To unlock the social power of the multiracial working class will require breaking the Laborite chains by which the union tops shackle the proletariat to their capitalist exploiters. Fostering class-collaboration has always been an article of faith for the trade-union bureaucracy, who formed the ALP parliamentary party in response to the defeats of class battles in the 1890s. Tying workers to ALP parliamentarism has been an historic graveyard for proletarian and all social struggles. The ALP’s “roots” lie in explicit rejection of class struggle and the adoption of “White Australia” racism. The exclusion of “cheap Asian labour” was the basis of the ALP’s chimera of bringing prosperity to its white Australian working-class base through domestic capital ownership and the exploitation of Australia’s natural resources.
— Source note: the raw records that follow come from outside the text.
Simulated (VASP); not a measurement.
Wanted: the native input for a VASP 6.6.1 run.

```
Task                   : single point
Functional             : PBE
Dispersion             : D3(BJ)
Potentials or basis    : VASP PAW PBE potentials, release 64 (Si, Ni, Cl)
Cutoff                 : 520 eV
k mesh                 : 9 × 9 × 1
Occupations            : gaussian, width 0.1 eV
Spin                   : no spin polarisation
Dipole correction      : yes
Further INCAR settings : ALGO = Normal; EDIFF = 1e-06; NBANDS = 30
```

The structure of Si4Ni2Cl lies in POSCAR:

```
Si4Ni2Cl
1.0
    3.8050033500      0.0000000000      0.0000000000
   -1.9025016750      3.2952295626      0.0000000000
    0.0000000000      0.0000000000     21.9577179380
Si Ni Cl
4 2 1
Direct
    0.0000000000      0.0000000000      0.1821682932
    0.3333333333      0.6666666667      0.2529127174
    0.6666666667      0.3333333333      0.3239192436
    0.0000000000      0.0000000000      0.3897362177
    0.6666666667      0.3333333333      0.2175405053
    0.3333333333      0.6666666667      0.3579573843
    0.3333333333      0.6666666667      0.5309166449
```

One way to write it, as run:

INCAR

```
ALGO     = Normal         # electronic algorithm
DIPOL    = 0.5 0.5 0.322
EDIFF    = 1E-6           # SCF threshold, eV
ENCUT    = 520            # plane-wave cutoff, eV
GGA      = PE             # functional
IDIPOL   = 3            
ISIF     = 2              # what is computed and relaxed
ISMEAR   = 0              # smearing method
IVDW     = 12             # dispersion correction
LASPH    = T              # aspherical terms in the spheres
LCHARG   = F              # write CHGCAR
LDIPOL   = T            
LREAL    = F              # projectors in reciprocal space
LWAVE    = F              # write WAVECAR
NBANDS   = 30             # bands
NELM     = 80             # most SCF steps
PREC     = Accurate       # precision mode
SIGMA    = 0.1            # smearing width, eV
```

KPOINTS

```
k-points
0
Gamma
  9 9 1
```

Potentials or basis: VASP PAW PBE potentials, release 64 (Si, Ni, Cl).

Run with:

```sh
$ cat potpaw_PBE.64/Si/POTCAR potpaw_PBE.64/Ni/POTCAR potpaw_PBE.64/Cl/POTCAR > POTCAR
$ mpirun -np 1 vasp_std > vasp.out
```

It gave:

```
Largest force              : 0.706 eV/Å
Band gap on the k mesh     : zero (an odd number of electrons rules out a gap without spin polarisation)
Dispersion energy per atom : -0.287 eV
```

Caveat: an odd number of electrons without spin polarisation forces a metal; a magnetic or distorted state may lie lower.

Capturing the class-collaboration and nationalism of the union tops, CFMEU national secretary, Michael O’Connor declared before the 4 July Perth rally, “Let’s make sure we use this [resources] boom to develop our economy, develop our community, develop our local kids ... we need the government to intervene and businesses to step up to the plate” (Australian Financial Review, 4 July). It is little wonder that a “Resolution on Immigration and Temporary Workers,” passed at a 14-15 June CFMEU Construction and General Divisional Executive Meeting and posted on the union’s national website, positively notes that the policy of the ALP “is that Australian workers have primary rights to Australian jobs” and “welcomes the implementation of a jobs board and statements by the Prime Minister and Government that EMA users will be required to offer jobs to Australian residents and citizens before bringing in temporary overseas workers.”

The union tops’ nationalist appeals to the capitalist state to defend “Australian jobs” is a cover for their prostration before the bosses’ attacks on unions, jobs and conditions. Their abject betrayal of class struggle has seen them sell out workers’ struggles in the bosses’ courts from the maritime dispute in 1998 to the knifing of the struggle at Qantas last year. In the last month alone, almost 30,000 jobs were lost with little or no struggle by the union bureaucrats.

Fused at the hip with the pro-capitalist ALP parliamentarians, the bureaucratic caste of trade-union misleaders is based on a thin layer of privileged workers. This caste is bought off by the crumbs obtained from the profits derived by Australian imperialist plunder and exploitation abroad. In contrast to the poisonous chauvinism promoted by the union bureaucracy, Marxists make clear that it is not overseas workers who cause unemployment but the bourgeois rulers at home and their capitalist system. While opposing all racist immigration laws including the indentured servitude that “guest worker” schemes represent, we do not seek to advise the bourgeoisie on how best to run their racist and exploitative system. The capitalist rulers will always use immigration to suit their purpose, which is first and foremost to maximise profit. As we wrote in our International Declaration of Principles:

“Modern capitalism, i.e., imperialism, reaching into all areas of the planet, in the course of the class struggle and as economic need demands, brings into the proletariat at its bottom new sources of cheaper labor, principally immigrants from poorer and less-developed regions of the world—workers with few rights who are deemed more disposable in times of economic contraction. Thus capitalism in ongoing fashion creates different strata among the workers, while simultaneously amalgamating the workers of many different lands. Everywhere, the capitalists, abetted by aristocracy-of-labor opportunists, try to poison class consciousness and solidarity among the workers by fomenting religious, national and ethnic divisions. The struggle for the unity and integrity of the working class against chauvinism and racism is thus a vital task for the proletarian vanguard.”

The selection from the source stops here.